Netronome/Corigine NFP Advanced Buffer Management (ABM) for Agilio SmartNICs
An optional QoS and queue-management feature that runs on Netronome (now Corigine) Agilio SmartNICs based on the NFP-4000 and NFP-6000 network flow processors. It plugs into the main NFP Ethernet driver to offload buffer management and traffic shaping on programmable 10/25/40/100 GbE adapters used in data centers and telco workloads.
recommendation
Worth keeping but worth labelling as a niche corner of the kernel, because the underlying NFP-4000 Agilio SmartNICs are still being sold new in 2025 by Corigine and the upstream NFP documentation continues to list these chips as supported. Activity is light, with only sparse 2024 touches and no obvious replacement, so the code should remain alongside the rest of the NFP driver rather than be removed; a note flagging it as a specialized, low-traffic feature would help future maintainers.
repository signals
sources
- lore.kernel.org
The ABM code still receives occasional upstream maintenance; this file was touched by a 2024 netronome patch rather than only in 2021.
- docs.kernel.org
Upstream kernel documentation says the NFP driver supports NFP3800/NFP4000/NFP5000/NFP6000 devices used in Agilio SmartNICs.
- corigine.com
Corigine's current Agilio CX product page lists NFP-4000 SmartNIC SKUs with 'BUY NOW', indicating the family was still being sold new in 2025/2026.

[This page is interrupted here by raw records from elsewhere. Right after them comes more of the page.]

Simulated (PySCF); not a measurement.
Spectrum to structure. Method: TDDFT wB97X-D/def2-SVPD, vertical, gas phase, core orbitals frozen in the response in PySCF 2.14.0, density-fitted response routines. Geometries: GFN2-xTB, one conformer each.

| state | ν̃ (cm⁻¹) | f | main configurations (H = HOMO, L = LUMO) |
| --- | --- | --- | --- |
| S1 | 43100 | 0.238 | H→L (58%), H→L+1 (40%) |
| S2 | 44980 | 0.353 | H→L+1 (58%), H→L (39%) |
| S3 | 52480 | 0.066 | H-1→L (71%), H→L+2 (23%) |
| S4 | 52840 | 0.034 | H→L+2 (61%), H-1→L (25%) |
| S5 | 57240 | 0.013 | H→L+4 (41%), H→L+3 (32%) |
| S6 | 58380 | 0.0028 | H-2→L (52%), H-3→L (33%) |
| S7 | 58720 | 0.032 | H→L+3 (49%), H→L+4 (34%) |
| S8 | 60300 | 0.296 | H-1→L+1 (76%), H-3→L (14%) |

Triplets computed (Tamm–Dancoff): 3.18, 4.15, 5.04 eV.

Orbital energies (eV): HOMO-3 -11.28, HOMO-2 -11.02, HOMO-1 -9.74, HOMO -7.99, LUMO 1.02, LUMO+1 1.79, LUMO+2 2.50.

codex reasoning notes (technical)
Lore first: `lore_activity` on `drivers/net/ethernet/netronome/nfp/abm/main.c` showed only sparse recent activity, with one real 2024 touch plus treewide churn and no evident removal thread in the sampled history. Local shell reads of `drivers/net/ethernet/netronome/Kconfig` and `abm/main.c` showed ABM is an optional NFP4000/NFP6000 QoS/queue-management app inside `nfp.ko`, not a standalone driver with a natural upstream replacement. Deployment evidence came from web search: opened docs.kernel.org result for supported device families and opened Corigine's Agilio CX product page showing current NFP-4000 SKUs for sale. Conclusion: niche but still-live hardware and feature area, so keep the code but annotate it as low-activity/specialized rather than deprecate or remove.